One of the main benefits videos have over text is that they allow for a much greater range of emotions. The more emotions you can elicit in the viewer, the more you will engage them.
From the unlimited number of emotions available, laughter is one of the most essential human traits you can use in your videos. Laughter creates an emotional bond between the viewers, among a large array of benefits.
Starting your videos with a laugh is a guaranteed way of engaging your viewers quickly, which explains why some of YouTube’s most popular videos are bloopers and other funny clips.
Here’s how you can create a funny video introduction:
Break their expectations
Humor is all about breaking your viewers’ expectations.
Consider Groucho Marx’s famous quote: “Those are my principles, and if you don’t like them… well, I have others.”

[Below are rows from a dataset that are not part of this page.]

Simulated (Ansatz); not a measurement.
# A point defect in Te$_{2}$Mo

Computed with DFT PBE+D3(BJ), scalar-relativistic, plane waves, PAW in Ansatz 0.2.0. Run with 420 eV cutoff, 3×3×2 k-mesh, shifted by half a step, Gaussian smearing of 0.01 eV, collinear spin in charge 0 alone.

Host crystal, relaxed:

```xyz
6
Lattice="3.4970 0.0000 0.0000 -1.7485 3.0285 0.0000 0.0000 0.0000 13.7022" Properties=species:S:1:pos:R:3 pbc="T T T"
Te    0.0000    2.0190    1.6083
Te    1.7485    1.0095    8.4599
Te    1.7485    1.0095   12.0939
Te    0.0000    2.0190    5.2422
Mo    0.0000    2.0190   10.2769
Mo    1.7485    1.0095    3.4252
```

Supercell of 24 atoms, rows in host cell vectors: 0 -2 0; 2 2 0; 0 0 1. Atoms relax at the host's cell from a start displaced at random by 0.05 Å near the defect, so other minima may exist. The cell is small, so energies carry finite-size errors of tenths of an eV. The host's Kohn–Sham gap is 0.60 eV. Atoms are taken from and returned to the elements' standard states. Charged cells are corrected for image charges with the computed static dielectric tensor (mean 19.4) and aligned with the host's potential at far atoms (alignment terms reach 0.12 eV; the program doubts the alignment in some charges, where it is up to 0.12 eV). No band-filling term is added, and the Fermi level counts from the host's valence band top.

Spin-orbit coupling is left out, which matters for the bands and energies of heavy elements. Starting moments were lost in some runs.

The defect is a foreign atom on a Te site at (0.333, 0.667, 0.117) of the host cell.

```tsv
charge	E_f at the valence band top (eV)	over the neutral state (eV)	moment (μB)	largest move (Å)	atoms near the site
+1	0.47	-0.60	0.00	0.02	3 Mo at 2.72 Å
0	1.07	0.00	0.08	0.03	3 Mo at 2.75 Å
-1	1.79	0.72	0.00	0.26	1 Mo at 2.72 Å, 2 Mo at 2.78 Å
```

What makes it funny is the pun after the ellipsis; it’s the unexpected and unapologetic lack of morals Groucho claims to have that makes his joke funny.
When you write your video introduction, ask yourself, “what’s the expectation your viewers have about the topic of your video?” Take it and flip it over its head.
In the first 25 seconds of the following video, the narrator—which happens to be called “Sciencephile the AI” and uses an artificial voice generator to narrate the script—builds momentum around the complexity of the video’s subject.
At first, you’d think Sciencephile the AI is referring to physics, as the video’s title suggests the video is about. But then, he breaks the expectations with some funny remarks.
Laugh at yourself
There’s no better way to use humor than to show your viewer that you, the host, are just like them. We are all drawn to think that whoever speaks to use in a video—or presentation, for what it’s worth — is an authority.
Use that bias we all have embedded to laugh at yourself. It will break the ice between the viewer and you, and you will gain their respect.
Joe Scott has built a large YouTube channel covering mostly science topics while using a mix of self-deprecating jokes, weird faces, and awkward silences. He has even created a “character” around himself, which makes his videos unique and funny.
Whether this “character” is real or not is irrelevant; these attributes make his videos funny and engaging, even when he covers complex topics.
Exaggerate a point
Exaggeration, or “hyperbole,” is a comedic device comedians use to make fun of a commonly accepted situation or idea. By exaggerating this idea, you are implicitly telling your viewers that you both know what or who you are talking about. This makes the viewer feel special and unique, something that builds trust between the viewer and yourself.
Jeff Nippard is a fitness expert who publishes videos on muscle building. In the following video, he parodies the “bro culture” that, after the global lockdown, started creating videos on training at home.
The first few videos already start by having Jeff sip coke (which is a common joke among fitness enthusiasts as something a beginner would do) and other ridiculous exercises, like “sip curls”—bicep curls done with milk jugs while drinking the milk at the same time.
Hook Your Audience with Your Video Introduction
With these five techniques, you will not write your video introductions like you did before. Now you know that catching your viewer’s attention early in your video is critical to engage them and increase your audience retention.
Find the right curiosity gap, introduce it fast, mix it with a story, and a funny remark, and you will hook them right away. Which of these five techniques are you going to use in your next video introduction?